This set of books claim to be for children ages 8 to 12, but I think they work better for 7 to 10 year olds. They look like leveled readers, and resemble them in their simple linear story lines. They are broken up in to chapters, that really are not necessary, but because of the volume of text on each page, allows for a young reader to take a break. All four books in the series are connected chronologically and contain the same characters. They more or less present a problem, bring over their friends, have one of the friends offer some advice tied to a hadith or ayat from the Quran, and the advice is tested, and then shared once more. They are about 20 pages and have activities at the end that range from solving clues to writing paragraphs. The sentences and vocabulary are about a second grade level, with translations of Arabic and Turkish words, along with references to the Quran and Hadith appearing in the footnotes on the page they are mentioned on.

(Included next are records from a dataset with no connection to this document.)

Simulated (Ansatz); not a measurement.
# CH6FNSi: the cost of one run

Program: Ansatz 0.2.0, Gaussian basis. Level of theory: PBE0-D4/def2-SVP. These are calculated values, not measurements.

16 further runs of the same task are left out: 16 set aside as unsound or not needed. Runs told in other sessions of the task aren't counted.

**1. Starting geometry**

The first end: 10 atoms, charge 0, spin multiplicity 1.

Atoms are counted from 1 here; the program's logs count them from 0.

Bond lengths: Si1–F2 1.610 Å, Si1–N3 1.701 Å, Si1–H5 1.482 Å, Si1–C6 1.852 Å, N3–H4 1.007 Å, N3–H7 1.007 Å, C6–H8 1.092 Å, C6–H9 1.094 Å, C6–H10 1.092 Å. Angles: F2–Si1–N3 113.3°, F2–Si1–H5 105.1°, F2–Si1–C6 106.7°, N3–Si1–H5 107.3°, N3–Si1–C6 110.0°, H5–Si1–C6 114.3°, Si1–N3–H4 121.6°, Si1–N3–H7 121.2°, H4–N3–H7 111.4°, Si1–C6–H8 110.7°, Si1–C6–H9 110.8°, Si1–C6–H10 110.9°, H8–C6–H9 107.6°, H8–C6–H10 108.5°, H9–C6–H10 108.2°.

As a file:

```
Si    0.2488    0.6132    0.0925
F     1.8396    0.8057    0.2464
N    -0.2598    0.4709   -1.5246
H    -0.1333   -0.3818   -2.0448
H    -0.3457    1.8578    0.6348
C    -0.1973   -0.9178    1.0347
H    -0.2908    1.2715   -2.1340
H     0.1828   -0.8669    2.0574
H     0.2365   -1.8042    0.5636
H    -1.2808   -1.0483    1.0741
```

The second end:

The best part of the books is that they are written by an 8th Grader, mashaAllah. I think they teach a lesson in a simple way, and while not terribly suspenseful or comical, they do succeed in showing Islamic lessons in relatable situations for kids. Some of the details seem excesses or meandering, but again, the fact that it is written by a kid, will inspire readers to listen differently to lessons about patience, accepting Allah’s will, recognizing one’s own limitations, and putting Allah (swt) above all else.
The pictures are colorful and simple. They appear every few pages in the book and provide a nice break from the text. They are sweet and not detailed, but sufficient for the story and level.